March of the Living (file)
March of the Living (file)Israel news photo: Flash 90

70 years ago, the Holocaust in Hungary began with the invasion of the German Wehrmacht in March 1944.

With gruesome efficiency Adolf Eichmann, supported by the Hungarian authorities, organized the deportation of hundreds of thousands of Hungarian Jews to Auschwitz. On November 1944, after the end of the regular deportations, people were sent on death marches from Budapest. 85,000 were sent to Austria for forced labor, 25,000 of whom perished already along the way from Budapest to the Austrian concentration camp Mauthausen. They died from exhaustion, hunger, or after being shot by their Nazi guards. 

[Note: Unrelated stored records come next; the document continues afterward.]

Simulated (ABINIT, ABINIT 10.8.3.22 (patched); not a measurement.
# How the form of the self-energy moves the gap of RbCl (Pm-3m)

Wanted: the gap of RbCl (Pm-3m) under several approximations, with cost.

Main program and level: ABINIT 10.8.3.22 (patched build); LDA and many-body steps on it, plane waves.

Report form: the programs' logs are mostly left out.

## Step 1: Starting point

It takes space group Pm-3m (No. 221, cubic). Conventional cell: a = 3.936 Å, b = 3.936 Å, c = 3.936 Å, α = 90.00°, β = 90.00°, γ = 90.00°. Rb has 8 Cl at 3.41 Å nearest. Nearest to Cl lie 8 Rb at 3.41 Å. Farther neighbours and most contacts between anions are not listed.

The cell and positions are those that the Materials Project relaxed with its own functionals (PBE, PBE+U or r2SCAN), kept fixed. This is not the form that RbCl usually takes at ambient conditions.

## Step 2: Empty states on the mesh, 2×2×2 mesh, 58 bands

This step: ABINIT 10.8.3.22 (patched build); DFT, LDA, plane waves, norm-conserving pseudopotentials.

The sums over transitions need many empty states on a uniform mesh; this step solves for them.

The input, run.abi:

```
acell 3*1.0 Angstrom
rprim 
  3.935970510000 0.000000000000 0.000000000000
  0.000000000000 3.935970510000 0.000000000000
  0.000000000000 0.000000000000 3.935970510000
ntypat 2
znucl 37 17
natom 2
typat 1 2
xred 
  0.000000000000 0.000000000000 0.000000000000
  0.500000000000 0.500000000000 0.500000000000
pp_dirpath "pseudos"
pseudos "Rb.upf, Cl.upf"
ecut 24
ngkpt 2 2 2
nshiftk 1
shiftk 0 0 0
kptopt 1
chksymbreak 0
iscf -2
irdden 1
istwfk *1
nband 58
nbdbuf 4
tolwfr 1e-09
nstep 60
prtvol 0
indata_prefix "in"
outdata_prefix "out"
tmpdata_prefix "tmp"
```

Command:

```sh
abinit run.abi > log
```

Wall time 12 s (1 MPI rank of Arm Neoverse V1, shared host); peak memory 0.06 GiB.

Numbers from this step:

70 years later, from April 22 to 27, 2014, the March of Life will take place in Hungary. Under the title “Remembering, Reconciling, and Shaping the Future in Friendship”, 250 participants from Germany will be walking together with several hundreds of participants from Hungary along the routes of the former death marches. 

At the sites where people were deprived of their rights, dispossessed, deported, and murdered, German and Hungarian descendants of the perpetrators will walk together with the children and grandchildren of Holocaust survivors. With the March, the participants want to honor Holocaust survivors and set a mark for Israel and against anti-Semitism and racism. 

Many of the participant’s fathers and grandfathers were actively involved in the Holocaust against the Jews of Hungary as members of the SS or Wehrmacht, as administration officials, or as members of the Hungarian Arrow Cross party. With memorial events and prayer marches they will make a powerful statement against forgetting and for remembering and reconciliation in twelve places all across Hungary. 

The March of Life will culminate in a major march on Saturday, April 26, in Budapest across the chain bridge to the Shoe Memorial near the Parliament building. The next day will see participants join the better-known “March of the Living” walking to the Keleti Station.

The March of Life is organized with the support of public institutions, the Lutheran, Reformed, and Free Churches, as well as in partnership with the “March of the Living International” and the Federation of Jewish Communities in Hungary (MAZSIHISZ). 

The March of Life was initiated by Jobst and Charlotte Bittner. Since 2007, reconciliation marches have taken place in 13 different nations and 120 cities with over 20,000 participants.

In November 2011, the initiative was honored with an award by the Israeli Knesset for its special efforts among Holocaust survivors. For 2014 and 2015, the organizers are planning on having reconciliation marches in 100 cities in Germany and neighboring countries to commemorate the death marches 70 years ago.